There has thus been no breach of Article 3 of the Convention in this
respect.
II ALLEGED VIOLATION OF ARTICLE 8 OF THE CONVENTION
- The
applicant complained about censorship of his correspondence with the
Court. He relied on Article 8 of the Convention which provides
in its relevant part:
“1. Everyone has the right to respect
for his ... correspondence.
2. There shall be no interference by a public
authority with the exercise of this right except such as is in
accordance with the law and is necessary in a democratic society in
the interests of national security, public safety or the economic
well-being of the country, for the prevention of disorder or crime,
for the protection of health or morals, or for the protection of the
rights and freedoms of others.”
A. Admissibility
- The Court notes that this complaint is not manifestly
ill-founded within the meaning of Article 35 § 3 of
the Convention. It further notes that it is not inadmissible on any
other grounds. It must therefore be declared admissible.
B. Merits
1. The parties' submissions
- The
applicant argued that the circumstances of his case disclosed a
breach of Article 8 of the Convention.
- The
Government refrained from expressing their opinion on the
admissibility and merits of the complaint. They noted that there had
been stamps reading “censored” on the envelopes of the
applicant's letters to the Court of 8 December 1999 and 16 June
2000, as well as the Court's letter to the applicant of 9 January
2003. However, the copies of these letters which were available to
the Government did not show any signs of censorship.
2. The Court's assessment
(a) Existence of an interference
- The
Court first observes that the applicant's letter of 29 November 1999
bears a red stamp reading “Censored on 7 December 1999,
Prosecutor of the Regional Prosecution Office” and an illegible
signature. The stamp appears on the envelope. Similar stamps appear
on the envelopes of the applicant's letters received at the Court on
23 March 2000 and 22 June 2000 (see paragraphs 18
and 19 above)
- The
applicant also submitted an envelope from the Court addressed to him,
which bears a purple stamp which reads “Censored”; it
also bears a handwritten date, 15 January 2003, and an illegible
signature (see paragraph 20 above)
- The
Court notes that the Government refrained from taking a position on
the question whether there had been an interference with the
applicant's right to respect for his correspondence. The Court has
held on many occasions that as long as the Polish authorities
continue the practice of marking detainees' letters with the
ocenzurowano stamp, the Court has no alternative but to
presume that those letters have been opened and their contents read,
even if there is no separate stamp on the letter as such (see
Matwiejczuk v. Poland, no. 37641/97, § 99,
2 December 2003, and Pisk-Piskowski v. Poland,
no. 92/03, § 26, 14 June 2005)
- It
follows that the censoring of the applicant's correspondence with the
Court amounted to an “interference” with his right to
respect for his correspondence under Article 8.
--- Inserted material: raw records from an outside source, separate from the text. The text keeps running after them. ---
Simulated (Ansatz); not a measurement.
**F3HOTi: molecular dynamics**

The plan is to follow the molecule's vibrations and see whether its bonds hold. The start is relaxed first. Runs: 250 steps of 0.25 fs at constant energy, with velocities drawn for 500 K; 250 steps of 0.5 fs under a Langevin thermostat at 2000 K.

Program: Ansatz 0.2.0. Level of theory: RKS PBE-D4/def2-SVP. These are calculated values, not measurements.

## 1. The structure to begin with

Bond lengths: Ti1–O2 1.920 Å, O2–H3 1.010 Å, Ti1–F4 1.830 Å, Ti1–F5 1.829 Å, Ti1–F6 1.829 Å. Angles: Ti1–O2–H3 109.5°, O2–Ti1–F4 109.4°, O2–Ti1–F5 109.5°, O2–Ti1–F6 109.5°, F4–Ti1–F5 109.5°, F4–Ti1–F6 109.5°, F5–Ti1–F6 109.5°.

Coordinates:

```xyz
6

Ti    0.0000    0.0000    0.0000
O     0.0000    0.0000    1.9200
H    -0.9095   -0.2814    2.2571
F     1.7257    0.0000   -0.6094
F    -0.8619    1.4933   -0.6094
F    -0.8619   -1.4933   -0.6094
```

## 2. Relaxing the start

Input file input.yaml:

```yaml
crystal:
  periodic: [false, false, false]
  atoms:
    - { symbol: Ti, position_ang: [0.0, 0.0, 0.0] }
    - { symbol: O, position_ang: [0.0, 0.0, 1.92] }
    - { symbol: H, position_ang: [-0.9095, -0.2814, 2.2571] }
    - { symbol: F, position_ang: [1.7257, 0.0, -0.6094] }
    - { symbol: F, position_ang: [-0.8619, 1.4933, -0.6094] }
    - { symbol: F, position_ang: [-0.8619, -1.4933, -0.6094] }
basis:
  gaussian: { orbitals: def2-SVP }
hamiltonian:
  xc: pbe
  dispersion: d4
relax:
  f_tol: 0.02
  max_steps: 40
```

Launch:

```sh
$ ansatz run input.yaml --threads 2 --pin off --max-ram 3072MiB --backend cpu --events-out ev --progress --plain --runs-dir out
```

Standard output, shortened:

(b) Whether the interference was “in
accordance with the law”
- The Court reiterates that any “interference by a
public authority” with the right to respect for correspondence
will contravene Article 8 of the Convention unless it is “in
accordance with the law”, pursues one or more of the legitimate
aims referred to in paragraph 2 of that Article and is
“necessary in a democratic society” in order to achieve
them (see, among many other authorities, Silver and Others
v. the United Kingdom, 25 March 1983, Series A
no. 61, p. 32, § 84; Campbell v. the
United Kingdom, 25 March 1992, Series A no. 233,
p. 16, § 34, and Niedbała v. Poland
no. 27915/95, § 78).
- The
Court observes that the Government did not indicate a concrete legal
basis in the domestic law for the impugned interference. It further
notes that the impugned interference took place on three occasions
between 7 December 1999 and 15 January 2003 when
the applicant had been detained pending trial or was serving a prison
sentence.
- The
Court observes that, according to Article 214 of the Code of
Execution of Criminal Sentences, persons detained pending trial
should enjoy the same rights as those convicted by a final judgment.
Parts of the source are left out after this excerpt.